Artist/Mentors Get Their Spotlight

“Lines of Inquiry” offers a diverse view of work by Westmont College’s Art educators.

Artist/Mentors Get Their Spotlight

Exhibitions showcasing professors and teaching artists from a given institution of learning can serve a double-duty function, but observers’ assumptions and predispositions can get tricky. From one perspective, faculty artist forums — such as the intriguing current show Lines of Inquiry at Westmont College’s Ridley-Tree Museum of Art — can seem like a chance to get a glimpse of what’s behind the curricular curtain of a school.

But to whatever degree the art on display at the museum indicates the feel and focus of the present Westmont Art Department, and how these mentoring artists might impact their students’ art, another presiding agenda is at work here. The exhibition is primarily an overview of a necessarily diversified group of artists in their own right, and each with personal directions, styles, and messages to convey.
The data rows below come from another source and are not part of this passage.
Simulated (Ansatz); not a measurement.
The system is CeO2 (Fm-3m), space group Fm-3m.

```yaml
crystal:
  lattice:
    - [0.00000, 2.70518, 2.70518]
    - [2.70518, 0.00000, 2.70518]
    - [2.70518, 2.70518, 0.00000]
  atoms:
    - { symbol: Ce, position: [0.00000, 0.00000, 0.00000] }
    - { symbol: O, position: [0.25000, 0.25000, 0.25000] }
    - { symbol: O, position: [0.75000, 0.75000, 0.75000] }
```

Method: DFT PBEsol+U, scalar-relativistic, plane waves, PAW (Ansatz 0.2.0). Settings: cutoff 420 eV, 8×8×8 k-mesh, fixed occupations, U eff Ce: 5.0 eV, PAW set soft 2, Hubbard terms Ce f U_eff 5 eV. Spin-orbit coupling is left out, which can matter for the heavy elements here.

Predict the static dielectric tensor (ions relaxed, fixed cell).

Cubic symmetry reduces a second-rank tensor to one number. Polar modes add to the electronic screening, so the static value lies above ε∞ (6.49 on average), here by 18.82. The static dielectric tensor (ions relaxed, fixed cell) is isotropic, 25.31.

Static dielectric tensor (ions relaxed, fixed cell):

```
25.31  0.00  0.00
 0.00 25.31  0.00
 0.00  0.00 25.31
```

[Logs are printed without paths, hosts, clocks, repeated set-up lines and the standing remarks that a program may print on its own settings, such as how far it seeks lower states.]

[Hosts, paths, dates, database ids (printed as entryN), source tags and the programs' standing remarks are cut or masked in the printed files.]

Said diversity, also a factor baked into the college’s interest in representing different media within its art faculty, is immediately apparent upon entering the entryway gallery space. On one wall, we find the pleasant photography of Brad Elliott, whose written statement, “I’m never not a photographer,” bears out his practice of capturing slices of found scenery. These include an infrared-like image on a trail, and such local visions as beach-centric takes on a lifeguard station and a distant oil rig. Elsewhere, fire rips and ripples through a hillside in “HELP,” with a fitting rough-focused urgency.